Norman Cook says Big Beach Bootique 5 is the show he has always wanted to do but never had the budget or the time.

“If you think about the ones on the beach, especially the second one, compared with the size of the crowd, the production was sh**, it was shocking.

“There was one screen vaguely showing things not in time and a couple of searchlights.

“For this one, because we have the whole structure of the stadium, we can put lights all around it.

“It’s going to feel more like being in half an enormous nightclub.”

The lasers that bounce around clubs do so on mirrors.

How special the visuals are depends on the time the venue has to arrange the reflectors on the walls and ceiling and make them all line up.

To give the intimate nightclub feel for the 23,000 Amex crowd tonight and tomorrow, Cook’s production team will build mirrors on to the most extreme parts of the superstructure.

“We can turn the whole thing into a grid of lasers,” he explains, while adding the stage will be in front of the East Stand, the crowd on the pitch and in the West Stand, and the bars in the North and South stands.

Agiant screen has been shipped in from Canada for the stage.

“It’s 600sq metres of LED, which isn’t so much like watching a big film, it becomes the light source. There are some lasers, pyrotechnics, and definitely some bells and whistles.”
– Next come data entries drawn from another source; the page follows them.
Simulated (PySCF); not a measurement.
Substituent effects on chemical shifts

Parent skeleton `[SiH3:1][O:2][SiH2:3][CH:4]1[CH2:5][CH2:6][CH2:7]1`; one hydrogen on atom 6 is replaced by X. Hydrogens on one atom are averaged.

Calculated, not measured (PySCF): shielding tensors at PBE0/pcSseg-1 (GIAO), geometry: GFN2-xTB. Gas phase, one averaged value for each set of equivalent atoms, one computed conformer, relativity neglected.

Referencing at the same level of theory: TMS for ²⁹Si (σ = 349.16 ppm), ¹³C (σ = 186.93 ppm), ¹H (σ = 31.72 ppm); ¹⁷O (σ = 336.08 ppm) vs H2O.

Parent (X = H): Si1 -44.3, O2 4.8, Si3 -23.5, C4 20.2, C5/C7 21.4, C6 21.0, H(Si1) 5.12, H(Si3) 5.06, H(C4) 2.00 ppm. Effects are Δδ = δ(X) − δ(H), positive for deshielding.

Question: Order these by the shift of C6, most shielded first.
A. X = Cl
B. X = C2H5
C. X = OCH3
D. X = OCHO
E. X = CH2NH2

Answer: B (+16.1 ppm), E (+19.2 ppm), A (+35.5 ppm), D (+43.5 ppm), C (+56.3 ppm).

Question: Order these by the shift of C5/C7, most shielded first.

Clearly, Cook knows a DJ can only provide so much entertainment.

“You try to find the best records and the biggest tunes and the right way to play them.

But beyond that, and waving your arms around and trying to get the crowd up, there is only so much you can do.”

At most festivals there are normally bands before DJs. At the other Big Beach Bootiques there was only time for one or two short support sets to warm up the crowd.

“As a DJ at a festival you’re always cutting corners, but over the past few years I have enjoyed seeing how far we can push it. For BBB5 we only have DJs and the whole day to build it.”

David Guetta supported Norman in 2007.

He is now a bona-fide superstar DJ and featured on Jessie J’s recent number one Laserlight.

Cook admits he didn’t get all his first choices to play the Amex, but drum ’n’ bass and dubstep producer DJ Fresh and anthemloving electro wizard Nero lower down the bill might be the next Guetta.

Expect a party set from The 2 Bears, who after years in the industry, hosting raves in London, have just released their debut record, Be Strong.

The 24-year-old London DJ Maya Jane Coles makes straight-up house and is another up-and-coming name to look out for.

Cook will finally share a bill in Brighton with his old pal Carl Cox, from whom he admits he owes 50% of his DJing style (the other 50% he credits to John Carter).

That the showis in a football stadium is enough of a sporting reference for Albion fan Cook.

“We checked out the ticket sales and only 10% have come through the football club.

So that’s the 10% of Albion fans that are into my music; so the other 90% are not football fans so we won’t pander to them.

“And I don’t have to think about that difficult remix of Sussex By The Sea.”

Cook says the set is ready to go.

He has a bag full of records, old and new, “to make people dance and give them a bit of edge”, to fill his hour-and-three-quarters set before the 10.30pm curfew.

The bars will open afterwards for an extra hour for somewhere to wind down rather than queue for the park and ride.

“I don’t want to make a political point, but I would like to make a sarcastic thanks to British Rail for being so accommodating with trains,” says Cook, in light of Southern Rail’s decision to cancel all trains for the evening.

In winter 2007, at BBB3, Cook flashed a message on screen: “Yes to Falmer”. That day has arrived.

“There is still a market out there for people who want to go and party. They can’t take that away from us,” he says.

Starts 3pm, tickets £38.50 per person, per night.